PRESS RELEASE
General To Lam’s Visit to the United States: An Affront to Peace Amid Escalating Transnational Repression by the Vietnamese Government
February 19, 2026
On the occasion of To Lam’s visit to the United States to attend the launch meeting of the Board of Peace, Viet Tan calls on governments not to legitimize the authoritarian consolidation underway in Vietnam.
Since assuming the position of General Secretary of the Communist Party of Vietnam, To Lam has centralized power in the hands of the security apparatus, entrenching a police-state model marked by pervasive surveillance, criminalization of dissent, and the expansion of repression beyond Vietnam’s borders.
In December 2025, exiled Vietnamese activists Le Trung Khoa and Nguyen Van Dai were each sentenced in absentia to 17 years in prison. These convictions are part of a deliberate strategy to intimidate and silence critics living abroad.
More alarmingly, Vietnamese authorities formally requested that German law enforcement arrest and extradite both activists to Vietnam. Berlin refused, consistent with its obligations to protect fundamental rights and asylum seekers. This attempt illustrates the willingness of To Lam’s regime to project its repression into democratic jurisdictions.
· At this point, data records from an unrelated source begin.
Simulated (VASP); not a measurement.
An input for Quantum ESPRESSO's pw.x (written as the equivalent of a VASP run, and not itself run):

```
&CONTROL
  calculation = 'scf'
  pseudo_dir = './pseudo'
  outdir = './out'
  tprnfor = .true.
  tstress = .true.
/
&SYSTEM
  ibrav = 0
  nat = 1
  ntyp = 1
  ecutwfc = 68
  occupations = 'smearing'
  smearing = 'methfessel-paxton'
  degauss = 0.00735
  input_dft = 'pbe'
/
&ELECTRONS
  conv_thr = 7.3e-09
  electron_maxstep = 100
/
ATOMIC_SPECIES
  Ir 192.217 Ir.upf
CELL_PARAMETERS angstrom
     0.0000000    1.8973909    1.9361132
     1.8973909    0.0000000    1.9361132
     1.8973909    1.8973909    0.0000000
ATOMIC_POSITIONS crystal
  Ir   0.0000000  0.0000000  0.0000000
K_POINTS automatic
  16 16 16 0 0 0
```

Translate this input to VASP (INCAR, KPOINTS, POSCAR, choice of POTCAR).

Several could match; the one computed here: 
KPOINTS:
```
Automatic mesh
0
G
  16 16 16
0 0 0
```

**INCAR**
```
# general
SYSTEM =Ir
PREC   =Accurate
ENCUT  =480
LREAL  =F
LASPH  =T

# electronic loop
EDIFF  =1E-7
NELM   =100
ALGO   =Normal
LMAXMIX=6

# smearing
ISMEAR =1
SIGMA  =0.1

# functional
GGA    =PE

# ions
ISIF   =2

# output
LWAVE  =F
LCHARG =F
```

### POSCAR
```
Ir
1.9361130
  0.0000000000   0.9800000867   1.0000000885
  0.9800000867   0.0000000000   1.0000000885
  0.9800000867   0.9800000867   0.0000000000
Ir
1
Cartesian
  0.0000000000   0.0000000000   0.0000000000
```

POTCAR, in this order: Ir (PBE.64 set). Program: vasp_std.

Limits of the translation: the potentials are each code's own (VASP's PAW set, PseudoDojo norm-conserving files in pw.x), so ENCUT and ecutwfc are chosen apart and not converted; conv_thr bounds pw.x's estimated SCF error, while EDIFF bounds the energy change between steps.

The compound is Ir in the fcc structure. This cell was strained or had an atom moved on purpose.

Vietnam under To Lam has also intensified online censorship. Numerous Facebook pages providing independent reporting have been blocked for users inside Vietnam following demands on Meta from Vietnamese authorities.
Hanoi’s pressure on an American technology company to comply with censorship orders is part of a broader effort to suffocate independent civic space as well as undertake unfair trade practices. When a foreign government pressures Meta to remove political content, or have its entire platform affected, the Trump administration needs to take action.
General To Lam’s participation in an initiative branded as the Board of Peace stands in stark contrast to the realities in Vietnam: arbitrary arrests, political convictions, digital repression, and attempts to extradite peaceful activists from abroad.
True peace cannot be built on fear, censorship, and the criminalization of dissent. It rests on the rule of law, protection of fundamental freedoms, and accountability of those in power.